The court’s opinion, written by Justice Clarence Thomas, was devoid of the fearsome, compelling specter raised in the briefing and during argument regarding the potential for troubling eventualities — for instance, that Caniglia may have harmed himself or his wife (or, perhaps, other innocent/intervening victims). A pithy four pages “long,” the opinion was unanimous and unambiguous: If police do not have the homeowner’s consent, an “exigent” circumstance, or a judicial warrant authorizing a search, then no version of Cady’s car exception applies to police entry into the home under the Fourth Amendment. “What is reasonable for vehicles is different from what is reasonable for homes,” Thomas wrote.

As always with realty – and, per Caniglia, the court’s Fourth Amendment jurisprudence — location matters. Specifically, the location of Cady’s warrantless search and seizure – a post-accident, routine search of an intoxicated, off-duty officer’s damaged and impounded car — simply cannot compare to a search of and seizure within a home. Governmental searches of vehicles regularly occur via exceptions to the Fourth Amendment’s warrant requirement; a myriad of decisions have constitutionalized warrantless searches of vehicles, their compartments, their containers and even their occupants. Not one of these warrantless exceptions is available for the home.

Accordingly, caretaking under Cady is not carte blanche for police to search or seize within the home, nor do their “caretaking” duties create a “standalone doctrine that justifies warrantless searches and seizures in the home,” Thomas wrote. Cady, itself, he noted, drew an “unmistakable distinction between vehicles and homes,” constitutionally embedding the exception outside the home.

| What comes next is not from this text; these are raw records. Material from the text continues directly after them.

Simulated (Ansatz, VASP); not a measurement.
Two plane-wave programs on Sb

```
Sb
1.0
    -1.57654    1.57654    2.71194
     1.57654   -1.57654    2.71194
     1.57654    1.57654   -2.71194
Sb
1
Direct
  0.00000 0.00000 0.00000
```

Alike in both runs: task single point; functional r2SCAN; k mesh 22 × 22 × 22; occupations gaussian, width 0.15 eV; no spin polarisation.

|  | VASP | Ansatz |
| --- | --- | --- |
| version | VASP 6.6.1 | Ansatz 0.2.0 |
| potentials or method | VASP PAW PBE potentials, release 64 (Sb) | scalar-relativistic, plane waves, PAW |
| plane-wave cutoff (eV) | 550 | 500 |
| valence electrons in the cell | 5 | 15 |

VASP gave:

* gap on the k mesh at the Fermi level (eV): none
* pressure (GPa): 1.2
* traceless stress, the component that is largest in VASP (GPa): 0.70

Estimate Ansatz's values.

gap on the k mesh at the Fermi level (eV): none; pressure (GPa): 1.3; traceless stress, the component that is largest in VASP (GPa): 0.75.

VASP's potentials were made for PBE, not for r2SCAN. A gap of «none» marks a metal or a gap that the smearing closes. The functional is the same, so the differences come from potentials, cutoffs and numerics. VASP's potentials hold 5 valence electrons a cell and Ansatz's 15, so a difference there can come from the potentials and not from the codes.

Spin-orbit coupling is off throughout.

That police may engage in a myriad of “civic” community caretaking functions did not move the court off its jurisprudential bright line. Certainly, such functions give texture to the modern, sometimes complex, role of policing. They do not, however, supplant the constitutional sanctity of the home. Accordingly, the Caniglia court declined the opportunity to expand Cady’s “community caretaking” exception and permit warrantless entry into the home.
 
The overarching theme here is that short of an exigent emergency, cops can't search your home and take your things. None of those things applied in this case, and the court reaffirmed unanimously that this is the case.

It was a simple call, even for Clarence Thomas to make.